August 06, 2012
Record Drought Causes Deer Corn Prices to Skyrocket
By Chad Love
Unless you've won the geographic lottery and are lucky enough to live in one of the few remaining U.S. counties not considered disaster areas, you're probably aware that there's a bit of a drought going on right now.
And when you combine record drought in the nation's corn-producing region with the demands of livestock feed, ethanol production and the river of high-fructose corn syrup that is a staple of the modern diet, that pesky little law of supply and demand starts kicking in. And that means there are a whole lot of corn-fattened deer out there who may have to re-learn how to forage like wild animals this year.
From this story on gosanangelo.com:
Torrid temperatures and poor rainfall in America's heartland are forecast to suck feeder budgets dry as corn prices hit a record high last week.
Ben McCulloch, a San Angelo-area rancher, feeds several tons of corn to the wildlife each season. He is bracing for higher operating costs this hunting season. "My ranches are free-range areas, not high-fenced, and we try to hold our deer with feed," McCulloch said. "It takes about 90 bags of corn each time we fill the sites, and this procedure takes place several times each season." For someone who buys feed by the truckload, last week's record corn price of $8.20 per bushel for September delivery is bad news as the opening of the Texas hunting seasons approaches.

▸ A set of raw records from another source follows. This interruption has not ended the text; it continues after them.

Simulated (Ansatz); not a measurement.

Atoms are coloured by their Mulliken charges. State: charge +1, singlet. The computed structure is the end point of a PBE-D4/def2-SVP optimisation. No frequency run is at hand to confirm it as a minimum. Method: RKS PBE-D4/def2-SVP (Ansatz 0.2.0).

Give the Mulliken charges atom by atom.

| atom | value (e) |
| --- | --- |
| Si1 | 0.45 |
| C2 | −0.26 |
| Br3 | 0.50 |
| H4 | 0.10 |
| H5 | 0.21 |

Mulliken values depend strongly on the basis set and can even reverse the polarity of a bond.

That's right: deer corn, which hunters in a number of states rely on to attract and hold deer to their hunting areas, is, quite simply, going through the roof. Now, without this getting into a debate over the ethics of baiting, this does beg the question: how much is too much before you stop feeding and take your chances with natural browse? Has the price of corn already affected how much you're pouring into your feeders?